GROOT Databases

This is a brief overview of the databases used by GROOT.


Overview

As mentioned on the groot-graphs page, GROOT creates variation graphs from Multiple Sequence Alignments (MSAs) and stores them as groot graphs.

The MSAs represent a clustered database, each cluster is a collection of sequences which share high nucleotide identity. GROOT reads in each MSA file and converts it to a graph.

A set of clustered databases is provided (use the groot get subcommand) or you can generate your own clustered database. To cluster a database yourself, you can use the following commands on any multifasta file containing the sequences you want to use with GROOT:

mkdir CLUSTERED-DB && cd $_

vsearch --cluster_size /path/to/ARGs.fna --id 0.90 --msaout MSA.tmp

awk '!a[$0]++ {of="./cluster-" ++fc ".msa"; print $0 >> of ; close(of)}' RS= ORS="\n\n" MSA.tmp && rm MSA.tmp

cd ..
  • the above snippet will create a clustered database in the directory CLUSTERED-DB - now you can run groot index
groot index -m ./CLUSTERED-DB

groot-db and groot-core-db

As mentioned earlier, the groot get subcommand can download a pre-clustered database for you to use with GROOT. The following databases are available:

  • arg-annot (default)
  • resfinder
  • card
  • groot-db
  • groot-core-db

The groot-db and groot-core-db are both databases that are derived from ResFinder, ARG-annot and CARD. They have been included after requests by several users for a combination of available ARG databases. They were made as follows:

groot-db is made by combining all sequences in ResFinder, ARG-annot and CARD. Duplicates are removed and the sequences are then clustered at 90% identity.

groot-core-db is made by combining sequences that are present in each of the ResFinder, ARG-annot and CARD databases. One copy of each sequence is kept and then this collection is clustered at 90% identity.

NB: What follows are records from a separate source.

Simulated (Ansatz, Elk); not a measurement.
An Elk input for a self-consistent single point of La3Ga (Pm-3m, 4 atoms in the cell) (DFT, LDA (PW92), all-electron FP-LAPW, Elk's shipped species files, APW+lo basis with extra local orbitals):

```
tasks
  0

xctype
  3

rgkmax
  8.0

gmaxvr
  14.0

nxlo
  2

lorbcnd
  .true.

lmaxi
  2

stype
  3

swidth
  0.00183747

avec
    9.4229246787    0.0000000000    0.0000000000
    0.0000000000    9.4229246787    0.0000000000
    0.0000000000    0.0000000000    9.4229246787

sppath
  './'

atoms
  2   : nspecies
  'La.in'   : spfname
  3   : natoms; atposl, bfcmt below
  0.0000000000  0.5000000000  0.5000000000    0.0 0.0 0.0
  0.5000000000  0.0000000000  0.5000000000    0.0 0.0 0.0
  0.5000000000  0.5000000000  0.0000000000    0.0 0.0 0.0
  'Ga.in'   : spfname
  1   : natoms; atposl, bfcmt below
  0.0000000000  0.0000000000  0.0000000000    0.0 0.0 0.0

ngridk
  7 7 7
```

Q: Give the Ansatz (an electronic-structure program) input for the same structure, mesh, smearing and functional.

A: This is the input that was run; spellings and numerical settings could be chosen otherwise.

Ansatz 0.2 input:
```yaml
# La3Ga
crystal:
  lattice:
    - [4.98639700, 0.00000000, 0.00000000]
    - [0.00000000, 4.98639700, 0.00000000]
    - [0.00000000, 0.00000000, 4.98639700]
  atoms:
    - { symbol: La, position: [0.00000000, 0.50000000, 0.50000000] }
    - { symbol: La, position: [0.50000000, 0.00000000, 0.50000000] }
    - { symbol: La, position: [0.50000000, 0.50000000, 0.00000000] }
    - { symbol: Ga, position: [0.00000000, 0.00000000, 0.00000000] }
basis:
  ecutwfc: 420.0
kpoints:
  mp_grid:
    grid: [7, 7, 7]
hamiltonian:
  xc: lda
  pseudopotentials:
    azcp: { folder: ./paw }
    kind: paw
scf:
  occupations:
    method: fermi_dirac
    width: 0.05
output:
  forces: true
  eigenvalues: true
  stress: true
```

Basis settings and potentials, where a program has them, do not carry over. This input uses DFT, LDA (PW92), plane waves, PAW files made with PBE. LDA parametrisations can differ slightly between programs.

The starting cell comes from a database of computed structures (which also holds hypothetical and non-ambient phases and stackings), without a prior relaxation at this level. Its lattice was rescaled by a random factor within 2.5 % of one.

Both groot-db and groot-core-db prepend a tag to each reference sequence so that the origin can be determined. For example:

>*groot-db_ARGANNOT__(AGly)APH-Stph:HE579073:1778413-1779213:801

In the directory downloaded by groot get, there will also be a timestamp that tells you when the database was created. The GROOT database will have used the most recently available versions of ResFinder/CARD/ARG-annot. The script used to do this is available in the GROOT repo:

db/groot-database/make-groot-dbs.sh